Moogfest has nestled a rare opportunity for concertgoers in this year’s bookings: a performance by indie icons the Magnetic Fields. Their 26-year narrative parallels the rise of Merge Records (taste purveyors extraordinaire and the Fields’ long-time label) and spans genres with a fluidity generated by the sardonic frontman Stephin Merritt’s universally revered songwriting. Inarguably one of the most prolific American musicians of his generation, Merritt has always shied away from live performance, preferring instead to focus on creation and curation with a schismatic focus — his side projects are numerous and he also does theater. Following The Magnetic Fields’ 1999 opus 69 Love Songs, Merritt took the band on an artistic turn in the 2000s, experimenting with instrumentation and production and spawning records whose titles mirrored his methodological whims. Albums like i, Distortion and Realism explore electric guitars reminiscent of the Jesus and Mary Chain and acoustic folk influences while remaining true to Merritt’s biting, lyric-driven iterations of the ballad, jazz, punk or pop song.

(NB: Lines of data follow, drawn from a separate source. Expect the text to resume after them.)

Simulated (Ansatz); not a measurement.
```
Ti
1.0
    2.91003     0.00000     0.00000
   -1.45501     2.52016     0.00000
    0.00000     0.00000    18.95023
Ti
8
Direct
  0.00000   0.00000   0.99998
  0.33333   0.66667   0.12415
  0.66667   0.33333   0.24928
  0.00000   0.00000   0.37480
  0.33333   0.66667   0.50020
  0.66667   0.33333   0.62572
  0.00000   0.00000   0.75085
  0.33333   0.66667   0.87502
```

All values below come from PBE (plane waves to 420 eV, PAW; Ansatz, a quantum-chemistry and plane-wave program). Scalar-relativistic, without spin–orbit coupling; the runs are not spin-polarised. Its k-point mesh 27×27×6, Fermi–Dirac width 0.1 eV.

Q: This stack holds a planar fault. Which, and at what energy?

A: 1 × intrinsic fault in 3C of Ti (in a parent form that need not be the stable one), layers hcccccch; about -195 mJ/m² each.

The Fields returned to both Merge and their historically synth-driven sound with 2012’s Love at the Bottom of the Sea. After a U.S. and European tour, they broke for summer; a documentary about the band was released, Merritt played solo shows and presumably (per his modus operandi) wrote songs in bars. After a season-long “resting” period, they’re hitting the road again. Shuffle’s Hannah Levinson caught up with Merritt via e-mail to talk about the Fields’ most recent album, songwriting, Moogfest and (necessarily) synths. The Magnetic Fields play Thomas Wolfe Memorial Auditorium on Saturday, Oct. 27.
Shuffle: Love at the Bottom of the Sea feels like a farcical, murderous and triumphant return to synthesizers: what prompted that after a three-album hiatus?
Stephin Merritt: Growing up in the golden age of electro-pop, I was used to hearing new sound combinations all the time. But in the 90s the technology stagnated, and the closest thing to a new sound was MIDI-controllable filters, which became a compositional element in house music but otherwise was not exactly an exciting new development. So after 69 Love Songs the Magnetic Fields took a break from synthesizers, waiting for new developments in design. It took 12 years, but there have been lots of great new instruments released recently. I love the organically unpredictable Dewanatron instruments; and nonlinear gadgets such as the Infernal Noise Machine, which is somewhere between an instrument and an effect; and Buchla’s module, the Source of Uncertainty. Synthesizers shouldn’t imitate organs (real organs have lots of character).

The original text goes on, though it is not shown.